The recent indictment by special counsel Robert Mueller of 12 Russian military officials for the hacking of Democratic servers and emails in 2016 is a powerful reminder – phishing works.
Regardless of where you stand politically, the concept of a simple phishing scam providing one nation-state access into systems that are involved with deciding the very future of another is downright scary.
We covered the attack in detail recently, but the action that started it all was a simple spearphishing campaign targeting 300 members of the Democratic party. All attackers need today is a targeted audience, great timing, and a believable email – in essence, good context – and email opens and clickthroughs are almost certain.

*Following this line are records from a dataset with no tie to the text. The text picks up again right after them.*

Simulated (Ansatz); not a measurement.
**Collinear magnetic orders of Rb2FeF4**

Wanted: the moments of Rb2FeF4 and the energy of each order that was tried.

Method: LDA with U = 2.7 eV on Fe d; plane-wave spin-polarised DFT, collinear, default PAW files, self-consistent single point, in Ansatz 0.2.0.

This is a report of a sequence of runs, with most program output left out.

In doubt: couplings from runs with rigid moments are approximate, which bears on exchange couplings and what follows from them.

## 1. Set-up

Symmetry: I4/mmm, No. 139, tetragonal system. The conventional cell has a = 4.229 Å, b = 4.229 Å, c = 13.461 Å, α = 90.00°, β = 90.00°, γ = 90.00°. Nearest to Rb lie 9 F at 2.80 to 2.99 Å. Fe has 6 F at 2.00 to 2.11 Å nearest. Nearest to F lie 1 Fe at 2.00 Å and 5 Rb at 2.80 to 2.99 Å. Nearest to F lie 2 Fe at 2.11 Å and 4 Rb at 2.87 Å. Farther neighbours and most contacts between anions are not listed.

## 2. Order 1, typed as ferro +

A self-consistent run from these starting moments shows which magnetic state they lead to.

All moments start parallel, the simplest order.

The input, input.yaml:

Phishing is usually the entry point to ransomware (predicted to cost upwards of $11.5B by 2019), cryptojacking, and data breaches (having an average cost of $3.86M in 2018). These losses are bad enough, but the possibility and ease of nation-state cyber-warfare via phishing-based data breach should warrant a response from organizations everywhere.
One can only assume the DCCC had some degree of layered security in place, and yet the phishing attacks against them were still successful. And since we all know phishing attacks can’t work without the user participating in the process, the weakest link here is the user.
The only way to “patch” the user and their lack of defenses is to engage them with new school security awareness training – training married with phishing testing to ensure users aren’t falling for common tactics and are constantly being security-minded as part of doing their job.